After all that hype through the years of customers being important, few businesses actually have the willingness or common sense to classify customer data in the same category as their account receivables.

The really strange thing in marketing is that the most successful businesses seem to be the ones with the system, tools, people, culture, and attitude to make customer profiling work for them.

Survey forms don't have to be long.

A survey form half the size of an A4 paper can get enough information if you know exactly what you want the data for.

Customer Data/Info Capture forms/DatabasesWill you recognize a database if you saw one?

Chances are if your accounting section or accountant is using a spreadsheet, you will probably have a set of databases somewhere on your PC.

Your sales summary in Microsoft Excel is a database.

Your mailing list is a database.

Your accounts receivable if organized in a spreadsheet is a database.

The key is to understand the logic behind the way the data in the database is organized.

I can go on and on about how databases can be used for a lot of things but that will mean writing a whole section altogether.

I'm writing a separate e-book on using databases in support of customer service. You can check that out.

You'll get a preview of that e-book from my website. Chances are I'll package it in portable digital format or PDF. The good news is the first edition will be free!

So keep logging on or simply subscribe to my newsletter.

Standard Business Forms (sales, accounting, service)


Let's run through several most common bunches of paperwork you take for granted that says so much about your customers.

Let's take your garden variety delivery receipt.

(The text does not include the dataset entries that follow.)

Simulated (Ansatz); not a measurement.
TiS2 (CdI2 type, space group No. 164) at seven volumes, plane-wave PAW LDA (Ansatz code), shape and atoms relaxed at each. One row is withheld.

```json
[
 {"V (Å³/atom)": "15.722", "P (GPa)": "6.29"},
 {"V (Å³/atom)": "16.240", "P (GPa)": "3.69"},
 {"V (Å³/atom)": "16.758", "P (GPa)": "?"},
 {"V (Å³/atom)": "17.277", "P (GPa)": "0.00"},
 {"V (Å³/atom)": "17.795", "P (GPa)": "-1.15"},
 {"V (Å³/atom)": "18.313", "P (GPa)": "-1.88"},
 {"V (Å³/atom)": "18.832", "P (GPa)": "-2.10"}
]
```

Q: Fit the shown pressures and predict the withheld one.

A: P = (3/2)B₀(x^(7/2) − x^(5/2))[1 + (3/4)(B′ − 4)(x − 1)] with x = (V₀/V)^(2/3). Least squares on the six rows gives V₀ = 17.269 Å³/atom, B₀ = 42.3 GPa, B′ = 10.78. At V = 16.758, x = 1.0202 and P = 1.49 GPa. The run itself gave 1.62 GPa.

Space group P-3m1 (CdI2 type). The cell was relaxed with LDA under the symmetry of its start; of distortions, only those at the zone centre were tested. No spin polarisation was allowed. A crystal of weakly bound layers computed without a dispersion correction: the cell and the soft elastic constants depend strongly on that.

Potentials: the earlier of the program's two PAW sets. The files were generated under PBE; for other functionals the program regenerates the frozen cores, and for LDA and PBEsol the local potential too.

What do you normally get from your delivery receipt?

Most of the delivery receipts are actually standard forms created by your printer rather than by your people.

This means the data you get from them are mostly very common.

A typical delivery receipt form allows you to get the following data: delivery receipt serial number, date of delivery, name of the customer (probably with address and contact information), description of whatever is being delivered (it might include details about warranty), value of the goods, payment or sales document reference, name of person or office suppose to receive the item described, the person preparing the form and the person who actually delivered the items.

Now let's take your common official receipt.

Your common official receipt has the following data: official receipt serial number, date of transaction, mode of payment, name of paying customer (You sometimes don't bother getting contact information anymore and worst is you only get a big letter "C".), amount actually paid, description of the item bought, name of the person receiving the amount and maybe some notes about order slip or warranty.

How could very common forms like these generate a profile of customers?

The forms themselves will not reveal anything yet.

The data in those forms however will reveal a lot about the specific transaction in the form and eventually about the customers involved in the transaction.

The data themselves will not be of any use unless organized in a structured form.

This data in structured form is what we normally refer to as a database.

Office Productivity Software


In my eleven years working and talking about technology, I still see and witness the most incredible applications of information technology.

My amazement is not on the new things that are being introduced in the market but by the boundless possibilities users find in the technology.

Take for example our common, garden variety Microsoft Word.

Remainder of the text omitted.